Most of the regulatory requirements imposed on the financial sector since the economic slump of 2008 have been focused on the mainstream banking system. But the shadow banking sector – which includes hedge funds, private equity and securitisation – engages in activities similar to banks and yet has traditionally been supervised more lightly and does not have access to central bank support or safeguards such as deposit insurance and debt guarantees.

While the shadow banking sector helps to provide financial liquidity to the banking sector, it has also created instability in the global financial system in recent years. This instability contributed to the collapse of Lehman Brothers in 2008 and helped to freeze global credit markets during the financial crisis.

Remedying the causes of financial instability

Globally, the total amount of shadow banking assets has more than doubled to over €50 trillion over the last decade and now accounts for almost a third of the global financial system. In Europe, shadow banking is worth over €23 trillion.
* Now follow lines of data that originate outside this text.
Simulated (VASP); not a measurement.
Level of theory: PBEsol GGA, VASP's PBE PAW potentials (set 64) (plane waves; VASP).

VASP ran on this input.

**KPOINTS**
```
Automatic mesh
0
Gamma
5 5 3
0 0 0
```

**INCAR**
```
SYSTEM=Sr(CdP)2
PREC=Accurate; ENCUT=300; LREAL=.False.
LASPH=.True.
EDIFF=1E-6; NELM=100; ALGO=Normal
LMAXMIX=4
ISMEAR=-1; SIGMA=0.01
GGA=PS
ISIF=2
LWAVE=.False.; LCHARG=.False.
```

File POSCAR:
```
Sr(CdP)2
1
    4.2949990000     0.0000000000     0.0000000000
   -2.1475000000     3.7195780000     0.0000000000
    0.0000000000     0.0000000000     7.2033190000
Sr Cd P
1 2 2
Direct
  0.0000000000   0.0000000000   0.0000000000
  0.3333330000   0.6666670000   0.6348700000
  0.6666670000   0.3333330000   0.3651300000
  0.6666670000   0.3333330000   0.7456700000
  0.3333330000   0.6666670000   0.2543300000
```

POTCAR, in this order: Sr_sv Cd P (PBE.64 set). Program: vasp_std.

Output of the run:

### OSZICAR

The sheer size of the shadow banking system and its close links to the regulated financial sector make it a potential source of systemic risk for states, governments and taxpayers, as any weakness could trigger a wave of contagion that would affect the regulated financial sector.

Capital requirements

The EU’s proposed reforms call for certain types of money market funds to hold a cash buffer equivalent to 3% of their assets in order to reduce the risk of the sort of runs on funds that occurred during the financial crisis.

The EU also proposes setting daily and weekly liquidity levels for money market funds as well as measures to help anticipate large redemptions and reduce overreliance on third-party credit ratings.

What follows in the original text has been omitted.